[Pitch] Expand usability of `withMemoryRebound`

Thanks for everyone's feedback. I made modest updates to the proposal document. The updated version is pasted below:

Expand usability of withMemoryRebound

Introduction

The function withMemoryRebound(to:capacity:_ body:)
executes a closure while temporarily binding a range of memory to a different type than the callee is bound to.
We propose to lift some notable limitations of withMemoryRebound and enable rebinding to a larger set of types,
as well as rebinding from raw memory pointers and buffers.

Swift-evolution thread: Pitch thread

Motivation

When using Swift in a systems programming context or using Swift with libraries written in C,
we occasionally need to temporarily access a range of memory as instances of a different type than has been declared
(the pointer's Pointee type parameter).
In those cases, withMemoryRebound is the tool to reach for,
allowing scoped access to the range of memory as another type.

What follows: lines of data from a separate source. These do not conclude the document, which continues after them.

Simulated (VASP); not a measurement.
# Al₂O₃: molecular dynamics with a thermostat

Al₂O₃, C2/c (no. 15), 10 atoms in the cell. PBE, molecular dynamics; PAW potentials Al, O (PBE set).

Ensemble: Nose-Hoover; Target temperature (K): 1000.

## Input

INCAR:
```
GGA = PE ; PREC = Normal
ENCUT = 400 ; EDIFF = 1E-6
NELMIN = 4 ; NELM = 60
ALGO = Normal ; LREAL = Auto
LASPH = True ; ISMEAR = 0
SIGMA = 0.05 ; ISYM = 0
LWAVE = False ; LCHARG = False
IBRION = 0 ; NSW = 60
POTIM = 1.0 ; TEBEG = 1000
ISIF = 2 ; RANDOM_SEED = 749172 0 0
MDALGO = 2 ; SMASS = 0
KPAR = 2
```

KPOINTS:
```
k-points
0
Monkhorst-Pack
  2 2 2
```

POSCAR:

As a reminder, the function is declared as follows on the type UnsafePointer<Pointee>:

func withMemoryRebound<T, Result>(
  to type: T.Type,
  capacity count: Int,
  _ body: (UnsafePointer<T>) throws -> Result
) rethrows -> Result

This function is currently more limited than necessary.
It requires that the stride of Pointee and T be equal.
This requirement makes many legitimate use cases technically illegal,
even though they could be supported by the compiler.

We propose to allow temporarily binding to a type T whose stride is
a whole fraction or whole multiple of Pointee's stride,
when the starting address is properly aligned for type T.
As before, T's memory layout must be compatible with that ofPointee.

For example, suppose that a buffer of Double consisting of a series of (x,y) pairs is returned from data analysis code written in C.
The next step might be to display it in a preview graph, which needs to read CGPoint values.
We need to copy the Double values as pairs to values of type CGPoint (when executing on a 64-bit platform):

var count = 0
let pointer: UnsafePointer<Double> = calculation(&count)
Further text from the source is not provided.